After some concrete slabs were poured, they were found to be deflecting, cracking and bending. That constituted direct physical loss of or damage to insured property, the Supreme Court of B.C. found in a decision released in August, 2014.
ALJV was awarded $8.5 million (including $7.149 million in costs relating to repair of the slabs) but denied $4 million in damages for increased sub-contractor costs. Both the contractor and insurers appealed, but B.C.’s appeal court sided with the lower court. Allianz has filed for leave to appeal with the Supreme Court of Canada. As of Jan. 18, 2016, all materials for Allianz’s applciation for leave to appeal had been filed.
The exclusion in ALJV’s policy is commonly known as LEG 2/96 and devised by the London Engineering Group. The exclusion clause was for:
“all costs rendered necessary by defects of material workmanship, design, plan, or specification, and should damage occur to any portion of the Insured Property containing any of the said defects the cost of replacement or rectification which is hereby excluded is that cost which would have been incurred if replacement or rectification of the Insured Property had been put in hand immediately prior to the said damage.”
The exclusion clause also stipulated that “For the purpose of this policy and not merely this exclusion it is understood and agreed that any portion of the Insured Property shall not be regarded as damaged solely by virtue of the existence of any defect of material workmanship, design, plan or specification.”
In ruling mainly in favour of Acciona, the B.C. Supreme Court cited the 2010 Supreme Court of Canada ruling in Progressive Homes Ltd. v. Lombard General Insurance Co. of Canada.
“In Progressive Homes, the Supreme Court [of Canada] rejected the argument advanced by the insurer that loss resulting from faulty workmanship can never be an accident or be fortuitous,” Mr. Justice Ronald Skolrood of the Supreme Court of B.C wrote in ALJV.
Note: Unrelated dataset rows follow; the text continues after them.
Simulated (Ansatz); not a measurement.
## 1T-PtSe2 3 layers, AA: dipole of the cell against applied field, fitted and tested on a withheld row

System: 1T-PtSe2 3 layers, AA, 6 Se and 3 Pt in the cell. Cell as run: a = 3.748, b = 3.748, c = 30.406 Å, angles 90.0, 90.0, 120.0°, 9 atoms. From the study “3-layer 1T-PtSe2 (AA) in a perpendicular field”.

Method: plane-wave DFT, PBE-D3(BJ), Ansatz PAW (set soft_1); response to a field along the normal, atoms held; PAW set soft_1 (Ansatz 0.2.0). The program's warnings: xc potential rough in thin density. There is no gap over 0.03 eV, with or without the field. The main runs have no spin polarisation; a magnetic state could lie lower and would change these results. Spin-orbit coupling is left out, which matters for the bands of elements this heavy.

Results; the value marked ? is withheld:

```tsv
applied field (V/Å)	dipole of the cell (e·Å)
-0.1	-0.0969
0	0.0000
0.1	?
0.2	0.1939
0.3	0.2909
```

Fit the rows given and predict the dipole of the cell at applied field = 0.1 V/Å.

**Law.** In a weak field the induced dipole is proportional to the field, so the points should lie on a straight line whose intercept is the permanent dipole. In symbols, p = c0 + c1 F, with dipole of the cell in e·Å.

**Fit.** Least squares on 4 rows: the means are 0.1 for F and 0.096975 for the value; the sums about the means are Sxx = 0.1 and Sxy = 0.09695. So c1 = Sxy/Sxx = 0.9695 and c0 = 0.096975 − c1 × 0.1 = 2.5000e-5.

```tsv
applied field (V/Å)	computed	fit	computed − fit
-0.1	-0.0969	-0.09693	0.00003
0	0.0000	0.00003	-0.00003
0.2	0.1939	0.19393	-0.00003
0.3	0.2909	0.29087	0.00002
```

Progressive Homes had been sued – for negligence and breach of contract – by the B.C. Housing Commission, which claimed that “significant water damage caused rot, infestation and deterioration” to four condominium developments. Progressive Homes had commercial general liability policies with Lombard. Those policies required Lombard “to defend and indemnify Progressive when Progressive is legally obligated to pay damages because of property damage caused by an occurrence or accident.”
Progressive Homes was initially unsuccessful in applying to the courts for a declaration that Lombard owed a duty to defend. The B.C. Supreme Court in 2007 ruled that defective construction is not an “accident” unless it causes damage to a third party.
The original CGL policy sold to Progressive Homes had an exclusion for “property damage to work performed by or on behalf of the Named Insured arising out of the work or any portion thereof, or out of materials, parts or equipment furnished in connection therewith.”
In a later CGL policy, there was an exclusion “with respect to the completed operations hazard to property damage to work performed by the Named Insured arising out of the work or any portion thereof, or out of materials, parts or equipment furnished in connection therewith.”
Two of the three B.C. Court of Appeal judges hearing Progressive Homes’ appeal found that “work performed” by a subcontractor could be covered by the CGL policy but “only if the damage was caused by a distinct item installed by a subcontractor, such as a boiler exploding.”
But a unanimous decision, the Supreme Court of Canada ruled that Lombard must defend Progressive Homes.
The question of whether defective workmanship is an accident “will depend both on the circumstances of the defective workmanship alleged in the pleadings and the way in which ‘accident’ is defined in the policy,” Justice Rothstein wrote on behalf of the Supreme Court of Canada.
Accident was defined in the first CGL policy as “continuous or repeated exposure to conditions which result in property damage neither expected nor intended from the standpoint of the Insured.”